Avraham Shalom was in charge of Israel's Shin Bet counterterrorism agency from 1980 -1986. In this refreshingly candid and controversial documentary he is joined by five other former heads of this organization. They offer a united front speaking against the ineptitude and indifference of various Israeli prime ministers. They claim these leaders had little understanding of the pain and anger of the one million Palestinians whose came under Israeli control following the Six-Day War. Since then there has been nothing but mutual distrust, violence, and countless failed negotiations and treaties.

In his debut as a documentary film director, Dror Moreh does a fine job getting these counterterrorism experts to talk about the Shin Bet's operations — the use of informers, secret missions, techniques used in interrogations, cases of torture, and strategies for dealing with the threats posed by the far-right in Israel. Two of the scariest sequences are accounts of the brutal murder of a couple of terrorists by Shin Bet agents after a bus hijacking and the assassination of Palestinian bomb-maker Yahya Ayyash via a bomb in his cell phone. Here revenge and the use of violence to fight terrorism comes across as both futile and morally bankrupt.

Avraham Shalom forecasts a "bleak" future in Israeli and Palestinian affairs since the army is now "a brutal occupation force that is similar to the Germans in World War II." Other former leaders of Shin Bet agree and lament that their homeland has become "a police state" seen in the eyes of the world as "cruel." Most of these spymasters favor a two-state solution.

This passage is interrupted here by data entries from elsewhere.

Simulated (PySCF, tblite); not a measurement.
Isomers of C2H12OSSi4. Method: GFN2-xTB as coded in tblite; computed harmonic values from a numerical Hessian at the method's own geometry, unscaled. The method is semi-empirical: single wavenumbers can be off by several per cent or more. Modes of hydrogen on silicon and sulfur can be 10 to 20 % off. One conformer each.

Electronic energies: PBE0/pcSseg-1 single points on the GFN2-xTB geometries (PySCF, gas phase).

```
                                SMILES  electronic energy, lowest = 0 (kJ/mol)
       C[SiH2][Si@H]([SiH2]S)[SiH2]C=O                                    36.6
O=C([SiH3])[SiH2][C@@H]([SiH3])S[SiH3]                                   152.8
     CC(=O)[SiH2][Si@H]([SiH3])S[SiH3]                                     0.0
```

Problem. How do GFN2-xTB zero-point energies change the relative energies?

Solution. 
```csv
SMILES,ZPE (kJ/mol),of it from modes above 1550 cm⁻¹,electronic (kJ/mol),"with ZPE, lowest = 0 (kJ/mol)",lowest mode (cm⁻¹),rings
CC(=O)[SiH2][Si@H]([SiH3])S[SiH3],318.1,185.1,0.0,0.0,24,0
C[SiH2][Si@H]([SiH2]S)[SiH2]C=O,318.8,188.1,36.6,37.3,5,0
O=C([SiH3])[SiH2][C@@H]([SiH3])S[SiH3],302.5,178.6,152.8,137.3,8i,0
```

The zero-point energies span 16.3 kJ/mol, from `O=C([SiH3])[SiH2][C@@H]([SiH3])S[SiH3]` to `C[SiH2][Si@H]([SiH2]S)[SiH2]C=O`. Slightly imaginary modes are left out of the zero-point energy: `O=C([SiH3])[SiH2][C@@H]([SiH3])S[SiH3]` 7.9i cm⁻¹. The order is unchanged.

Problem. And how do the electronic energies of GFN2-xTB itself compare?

The most compelling description of the continuing standoff between Israel and Palestine is that both parties have out of hatred and anger accepted the attitude reflected in the title of Philip C. Winslow's titled 2007 book: Victory For Us Is To See You Suffer. The terrorist attacks on Israel and the high tech killings of Palestinians provide continuing evidence that things have not changed and, as the former leaders of Shin Bet point out, are getting worse.

For us, the true miracle is witnessing the spiritual transformation of avid hawks into lovers of peace. We don't see that very often and when we do, we want to bow to them as our own gesture of peace.

Screened at The 50th New York Film Festival: September/October 2012.